John Cutler on “Agile,” good design, and the reasons the two often seem at odds.

July 29, 2018Filed under tech#agile#business#design#software developmentMarkdown source

In line with my recently stated desire to share out things I’m reading:

I just ran into a really excellent piece by John Cutler (who is also new to me), Is Agile the Enemy (of Good Design)?. The whole thing is worth your time, but a couple bits in particular stood out to me in light of some ongoing conversations Ben Makuh about wisdom and folly in startup culture.

In particular, these two bits from other designers Cutler cites sum up a huge amount of what’s wrong with a lot of what passes for “Agile” and indeed for “startup culture”:

The stuff you’re talking about rarely happens. It is all about “ship, ship, ship”. We don’t pivot. We don’t refine. The product owner just wants to mark it done in Jira. The MVPs are an excuse to get crappy stuff out the door. I guarantee that if I am methodical with my prototype testing, I can come up with something better because I will expose it to users. Not AS great as doing it the perfect Agile way, but better than nothing. I mean I struggle even to do usability testing. So you know…yes in theory all that is good, but it doesn’t happen.

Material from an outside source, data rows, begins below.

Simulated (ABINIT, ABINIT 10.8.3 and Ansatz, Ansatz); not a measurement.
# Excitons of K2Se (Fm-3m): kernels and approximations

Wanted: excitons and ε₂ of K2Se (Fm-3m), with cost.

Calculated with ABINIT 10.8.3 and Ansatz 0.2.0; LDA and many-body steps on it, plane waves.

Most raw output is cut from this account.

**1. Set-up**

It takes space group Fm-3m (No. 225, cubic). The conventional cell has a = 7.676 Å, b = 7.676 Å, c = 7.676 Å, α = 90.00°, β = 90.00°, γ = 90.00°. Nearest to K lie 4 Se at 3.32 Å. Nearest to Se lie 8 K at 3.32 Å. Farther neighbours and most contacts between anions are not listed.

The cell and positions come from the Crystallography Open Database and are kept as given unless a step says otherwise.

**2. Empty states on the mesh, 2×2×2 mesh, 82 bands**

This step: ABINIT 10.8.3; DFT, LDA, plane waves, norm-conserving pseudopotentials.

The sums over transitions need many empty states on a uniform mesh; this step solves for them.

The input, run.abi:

The enemy of both actual agilistas and the UX/design community in 2018 is, as John points out, short-term, output-centric thinking driven by a focus on short-term financial results, and all the cultural ramifications of this mindset.

These things are antithetical to the original ideas of the Manifesto for Agile Software Development. But they’re also, well… pretty common. As Cutler puts it:

…Agile — like many other things in cut-throat business — is often no match for the universal threats of output fetishism, success theater, and cutting corners. Trust me… these predated Agile.

And this is some hot fire here:

So where does this leave us? Designers have a right to be concerned. At least with waterfall no one prematurely yells “ship it” in the middle of the project. Designers have time to work instead of trying to jump on and off the sprint conveyor belt. And because the “thing” is built in a big batch, they have time to tackle the design problem holistically right from the beginning. “Good” waterfall beats abused Agile any day.

He’s not wrong. You should read the whole thing.